Ed Miliband must assume "true leadership" as Labour is in "serious trouble" ahead of the 2015 General Election, according to a major study.
The four-year project, conducted by Aston University academic Professor John Gaffney, warned that Labour's chance to win the 2015 General Election is "slipping away".
Gaffney, who held six focus groups and interviewed 30 "elite" experts between 2010 and 2014, also found that voters do not understand Labour's One Nation message because it has never been "adequately explained" to them by Miliband.
"Miliband has sometimes failed to perform as a leader and make his One Nation narrative stick," Gaffney said.
"The voters, the media, even his own party are wholly unconvinced of his ability to be a strong leader.
"The time is now for Miliband to start performing like a potential prime minister."
The academic recommended that Miliband must form a strong shadow cabinet heading into May and "weed out" out those who do not trust him as leader.
"A few sackings between now and May could do Miliband a lot of good," Gaffney said.
"He needs a team of people who are behind him all the way, not just simply mumble their support whenever rumours of the latest leadership plot surface. It's time for Miliband to give his inner circle an ultimatum: back me or get out.
"Above all, Miliband must show his vision of tomorrow. Strong performance can only be matched by strong policies.
"Labour must make clear what their plan is for their first 100 days in power, otherwise they have no chance of convincing voters of who they are and what they stand for.
"Labour's chance is slipping away. If they stand any chance of winning in May, they must take action now.

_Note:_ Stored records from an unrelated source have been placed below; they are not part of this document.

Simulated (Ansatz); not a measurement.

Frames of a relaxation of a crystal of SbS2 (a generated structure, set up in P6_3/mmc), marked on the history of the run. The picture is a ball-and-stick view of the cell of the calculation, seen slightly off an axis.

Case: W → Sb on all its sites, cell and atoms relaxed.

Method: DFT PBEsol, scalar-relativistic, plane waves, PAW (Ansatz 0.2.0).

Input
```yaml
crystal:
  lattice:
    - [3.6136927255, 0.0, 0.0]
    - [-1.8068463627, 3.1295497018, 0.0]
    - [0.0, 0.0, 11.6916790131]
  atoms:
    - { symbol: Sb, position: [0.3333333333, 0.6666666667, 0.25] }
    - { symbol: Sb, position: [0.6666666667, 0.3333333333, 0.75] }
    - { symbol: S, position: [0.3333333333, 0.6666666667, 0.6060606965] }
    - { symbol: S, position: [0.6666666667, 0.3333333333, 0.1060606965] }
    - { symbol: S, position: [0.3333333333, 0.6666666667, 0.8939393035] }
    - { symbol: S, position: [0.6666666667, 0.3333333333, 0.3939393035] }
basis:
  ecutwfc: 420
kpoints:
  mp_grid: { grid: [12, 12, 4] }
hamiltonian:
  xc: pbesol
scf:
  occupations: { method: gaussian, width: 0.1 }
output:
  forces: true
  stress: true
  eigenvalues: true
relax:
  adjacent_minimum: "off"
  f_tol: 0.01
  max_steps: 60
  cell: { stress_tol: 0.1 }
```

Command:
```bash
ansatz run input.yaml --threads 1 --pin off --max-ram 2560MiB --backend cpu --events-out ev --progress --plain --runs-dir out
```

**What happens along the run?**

"They must stick with Miliband – to change leader now would just demonstrate panic – but Miliband must assume true leadership, with a united team behind him to drive strong, distinctive policies and give the party what it needs for success in 2015."
The latest opinion poll from YouGov for The Sun put Labour two points ahead of the Conservatives (34% vs 32%), with Ukip on 15% and the Liberal Democrats on 7%.